Morgan v. Republican Pub. Co.
| Decision Date | 02 June 1924 |
| Citation | Morgan v. Republican Pub. Co., 249 Mass. 388, 144 N. E. 221 (Mass. 1924) |
| Parties | MORGAN v. REPUBLICAN PUB. CO. |
| Court | United States State Supreme Judicial Court of Massachusetts Supreme Court |
OPINION TEXT STARTS HERE
Appeal from Superior Court, Suffolk County; Sanderson, Judge.
Action of libel by Howard W. Morgan, doing business as the Morgan Detective Agency, against the Republican Publishing Company. From an order sustaining demurrer to declaration, plaintiff appeals. Demurrer overruled.
R. G. Wilson, Jr., of Boston, for appellant.
M. Klein, of Boston, for appellee.
The case is here on appeal from an order sustaining a demurrer to the plaintiff's declaration, in an action of libel. The defendant published in its paper the story of an alleged conspiracy to ‘frame’ Captain Quilty of the Springfield police department, in connection with a probe of that department, by getting possession of his automobile, loading it with contraband liquor, and having the captain charged with illegal transportation. The article recited that one Mokus received $400 to purchase the liquor, and then absconded with the money; and that upon his arrest he made a confession, implicating as the active plotter one Hannibal L. Hamlin. Hamlin was referred to as ‘private detective of the Morgan Detective Agency of Boston,the same firm that worked for District Attorney Charles H. Wright during the probe.’ The declaration alleged that Hamlin never was in the employ of the plaintiff, who carried on business as the Morgan Detective Agency; and that by means of the publication the plaintiff ‘has been greatly injured in his personal and business reputation, and his business greatly injured by the loss of patronage which he otherwise would have had, all to his great damage.’ While the demurrer assigned several causes we understand that the only ground relied on, both in superior court and in this court, is that it does not appear that the defamatory statements were made concerning the plaintiff; that the use of the word ‘Morgan’ in no way connects him with the alleged crime, but merely indentifies Hamlin.
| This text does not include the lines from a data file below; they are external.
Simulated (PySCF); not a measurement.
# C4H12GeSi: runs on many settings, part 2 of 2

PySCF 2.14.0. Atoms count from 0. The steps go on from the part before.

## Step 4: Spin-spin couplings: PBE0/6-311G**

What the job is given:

As was said by Field, J., in Twombly v. Monroe, 136 Mass. 464, 469:
‘It is only when the court can say that the publication is not reasonably capable of any defamatory meaning, and cannot reasonably be understood in any defamatory sense, that the court can rule, as matter of law, that the publication is not libelous, and withdraw the case from the jury, or order a verdict for the defendant.’
Taking the language used, in the light of the extrinsic facts alleged, the test is, How could reasonable men interpret the words printed in the defendant's paper, as affecting the plaintiff? And in interpreting the language, it is to be borne in mind that:
‘A defendant is liable for what is insinuated as well as for what is stated explicitly.’ Merrill v. Post Publishing Co., 197 Mass. 185, 193, 83 N. E. 419, 423.
Further:
‘If the words published are fairly capable of two meanings, one harmless and the other defamatory, it is a question for the jury in what sense readers may have understood them.’ Twombly v. Monroe, supra, page 468.
The article in question not only involved Hamlin in a conspiracy to commit crime and defame the captain of the police force, but falsely identified him as a member of the plaintiff's detective agency,...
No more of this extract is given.